US Senate passes funding package for homeland security that excludes ICE

ICE officer monitoring travelers at George Bush Intercontinental Airport in Houston
Donald Trump said he would put ICE agents in airports until Democratic lawmakers agreed to a DHS budget bill. Photograph: Ronaldo Schemidt/AFP/Getty Images

The US Senate has passed legislation that will finance most of the Department of Homeland Security (DHS) but withhold funds from Immigration and Customs Enforcement (ICE) and part of Customs and Border Protection (CBP).

The Senate approved the funding package by a voice vote in a rare overnight session, ahead of Congress’ scheduled two-week recess on Friday. The agreement would fund the DHS subagencies affected by the lapse in funding which has lasted almost six weeks, such as the Transportation Security Administration (TSA), US Coast Guard, Federal Emergency Management Agency (Fema) and the Cybersecurity and Infrastructure Security Agency (Cisa).

However, the House of Representatives will still need to act in order to end the partial shutdown, and they could vote as soon as Friday.

Lawmakers have been deadlocked for two months over broader DHS funding. Democrats, for their part, have demanded stronger guardrails on federal immigration enforcement, in the wake of the fatal shootings of two US citizens during the Trump administration’s immigration crackdown in Minneapolis.

Republicans ultimately conceded to an 11th-hour deal that Democrats have been pushing for weeks – reopening only the affected agencies and omitting funding for ICE and CBP.

In a statement, Chuck Schumer, the Senate minority leader, welcomed the funding package, passed by unanimous consent, but said that it “could’ve been accomplished weeks ago if Republicans hadn’t stood in the way”.

“Democrats held firm in our opposition that Donald Trump’s rogue and deadly militia should not get more funding without serious reforms, and we will continue to fight for those reforms,” he added.

Since ICE received $75bn through the president’s sweeping policy bill last year, it has been largely insulated from the funding lapse that has hit other parts of the DHS.

Prior to the pre-dawn breakthrough on Capitol Hill, Trump said he would sign an executive order to immediately pay 50,000 airport security workers. On Truth Social, the president said he would sign the order to “quickly stop the Democrat Chaos at the Airports”.

This comes amid historic wait times at airports and weeks of missed paychecks for TSA workers. US media has been full of images of gigantic queues at many airports across the country and angry flyers missing their planes.

The acting TSA chief, Ha Nguyen McNeill, said this week that some officers are sleeping in cars or selling plasma, and 40% have stopped reporting to work. The White House also said nearly 500 agents have quit since last month.

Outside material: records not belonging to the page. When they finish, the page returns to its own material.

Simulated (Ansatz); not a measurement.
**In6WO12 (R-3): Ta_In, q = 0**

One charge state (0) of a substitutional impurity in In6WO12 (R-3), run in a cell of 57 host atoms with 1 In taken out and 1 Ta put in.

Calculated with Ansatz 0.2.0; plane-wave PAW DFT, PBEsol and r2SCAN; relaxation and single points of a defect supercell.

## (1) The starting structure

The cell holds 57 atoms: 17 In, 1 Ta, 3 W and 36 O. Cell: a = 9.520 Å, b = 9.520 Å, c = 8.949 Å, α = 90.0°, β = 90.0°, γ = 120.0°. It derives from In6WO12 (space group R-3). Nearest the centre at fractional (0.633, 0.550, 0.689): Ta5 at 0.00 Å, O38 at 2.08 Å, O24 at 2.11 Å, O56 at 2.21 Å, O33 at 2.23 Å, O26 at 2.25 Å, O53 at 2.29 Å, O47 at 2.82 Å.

Funding for immigration enforcement has not lost steam, as Republicans continue to float the potential of passing this, along with money for the administration’s military campaign against Iran and portions of the Save America act, through reconciliation - a process that requires only a simple majority in the Senate.

Late Thursday, Republican senator Lindsey Graham, who chairs the budget committee, said that he will “proceed quickly and efficiently” to ensure “ICE and other vital functions of homeland security, as well as the US military and efforts to increase voter integrity, are Democrat-resistance proof”.